Thursday, September 10, 2015

Spinning Starlight by R.C. Lewis

spinning starlight
Spinning Starlight by R.C. Lewis
Released: October 6th 2015
Publisher: Disney-Hyperion
Source: ARC from NetGalley in exchange for an honest review

Goodreads | Amazon

Sixteen-year-old heiress and paparazzi darling Liddi Jantzen hates the spotlight. But as the only daughter in the most powerful tech family in the galaxy, it's hard to escape it. So when a group of men show up at her house uninvited, she assumes it's just the usual media-grubs. That is, until shots are fired.

Liddi escapes, only to be pulled into an interplanetary conspiracy more complex than she ever could have imagined. Her older brothers have been caught as well, trapped in the conduits between the planets. And when their captor implants a device in Liddi's vocal cords to monitor her speech, their lives are in her hands: One word and her brothers are dead.

Desperate to save her family from a desolate future, Liddi travels to another world, where she meets the one person who might have the skills to help her bring her eight brothers home-a handsome dignitary named Tiav. But without her voice, Liddi must use every bit of her strength and wit to convince Tiav that her mission is true. With the tenuous balance of the planets deeply intertwined with her brothers' survival, just how much is Liddi willing to sacrifice to bring them back?

Haunting and mesmerizing, this retelling of Hans Christian Andersen's The Wild Swans strings the heart of the classic with a stunning, imaginative world as a star-crossed family fights for survival in this companion to Stitching Snow. (from Goodreads)

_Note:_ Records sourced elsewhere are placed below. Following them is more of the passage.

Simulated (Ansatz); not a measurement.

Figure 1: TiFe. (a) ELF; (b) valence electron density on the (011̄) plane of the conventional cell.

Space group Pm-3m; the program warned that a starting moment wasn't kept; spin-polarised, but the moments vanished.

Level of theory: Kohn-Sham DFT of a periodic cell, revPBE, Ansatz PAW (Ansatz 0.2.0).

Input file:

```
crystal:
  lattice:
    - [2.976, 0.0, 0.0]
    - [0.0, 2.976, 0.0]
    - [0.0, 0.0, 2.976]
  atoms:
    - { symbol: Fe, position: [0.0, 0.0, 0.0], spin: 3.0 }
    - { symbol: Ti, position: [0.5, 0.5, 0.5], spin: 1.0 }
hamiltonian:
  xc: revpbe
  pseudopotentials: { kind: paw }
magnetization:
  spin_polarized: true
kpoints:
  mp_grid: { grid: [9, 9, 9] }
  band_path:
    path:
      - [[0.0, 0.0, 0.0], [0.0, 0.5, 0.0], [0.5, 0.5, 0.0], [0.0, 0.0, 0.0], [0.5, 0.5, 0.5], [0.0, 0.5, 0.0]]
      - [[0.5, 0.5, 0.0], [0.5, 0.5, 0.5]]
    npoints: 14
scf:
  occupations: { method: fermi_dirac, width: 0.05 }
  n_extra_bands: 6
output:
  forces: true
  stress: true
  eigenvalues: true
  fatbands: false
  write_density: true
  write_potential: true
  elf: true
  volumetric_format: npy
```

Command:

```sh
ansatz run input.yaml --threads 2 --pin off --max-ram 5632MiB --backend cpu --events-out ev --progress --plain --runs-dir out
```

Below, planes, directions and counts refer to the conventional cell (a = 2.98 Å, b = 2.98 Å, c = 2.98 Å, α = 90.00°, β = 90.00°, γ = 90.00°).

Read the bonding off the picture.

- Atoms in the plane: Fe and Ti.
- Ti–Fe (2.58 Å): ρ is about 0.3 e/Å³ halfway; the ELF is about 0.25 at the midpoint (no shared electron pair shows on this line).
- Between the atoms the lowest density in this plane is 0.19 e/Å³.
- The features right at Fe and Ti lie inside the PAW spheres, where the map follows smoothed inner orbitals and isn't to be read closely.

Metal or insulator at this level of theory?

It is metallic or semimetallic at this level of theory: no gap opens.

I've never been a scientifically or technologically minded person, so it surprised me just how much I enjoyed this book (as well as R.C. Lewis's first book and companion novel, Stitching Snow). It's kind of like being thrown head first into a Star Trek episode, with the characters talking about this device or interacting with that tech. It certainly kept me on my toes in order to keep up with each important piece of sci-fi that was mentioned! Sci-fi as a genre is not one that I usually gravitate towards, but since R.C. Lewis intertwined it with a bit of fantasy and a healthy dose of fairytale re-imaging, I HAD to read.


While Spinning Starlight does have a wonderful romance in it, at its heart this book is about family. As the youngest of nine children, Liddi has never known a life without her tech-genius brothers, and her relationship with them truly is what makes this book special. I loved the bond Liddi shared with each and every one of them. I loved how they defined her, and how she comes to define herself without them. All her life she's lived in their shadows, with the eyes of the entire galaxy waiting for her to live up to the Jantzen family name. That's a lot of pressure to live with! And Liddi may have crumbled under it... had she not found her own voice, ironically by losing it.

Liddi is thrown into a world that she does not know, tasked with saving her brothers, the most important people in her life, much less the galaxy's - all while unable to speak. She's never trusted anyone but her brothers, and now their fate relies on her trusting a young man who has every reason to doubt her. There is so much that could go wrong, SO MUCH that relies on Liddi's strength of will. It was fantastic to watch and to feel Liddi's weaknesses become her strengths. She is the kind of heroine I LOVE rooting for!

Tiav was an interesting character to follow, as well. He is tasked from the get go as Liddi's handler when she stumbles out of a portal, lost, helpless, and confused, into his world. Their relationship is so sweet. It's riddled with boundaries - communication, cultural, religious - and rife with misunderstandings. And yet, these two just get each other. I loved watching them grow up and take on the galaxy together, with all the ups and downs that come with adventures.

The worlds in which Lewis created was thrilling to discover. Liddi comes from a seven planetary system, with a fabled eighth that turns out to be not so fabled. The seven planets are linked and completely reliant on each other, and Jantzen Tech is at the heart of keeping them connected. And Tiav's world, the eighth planet, is so wildly different in values and practice. Through these differences, Lewis explores the role that religion and technology play in society. How over-zealous, extremist behavior on both sides do far more damage than anything else.

This book explores trust and dependency and family and love and hate and self-worth and pride and humility. There is so much for a reader to take away from it! I highly recommend adding this book to your TBR list! And if you already have, then I recommend moving it up and reading this book as soon as possible!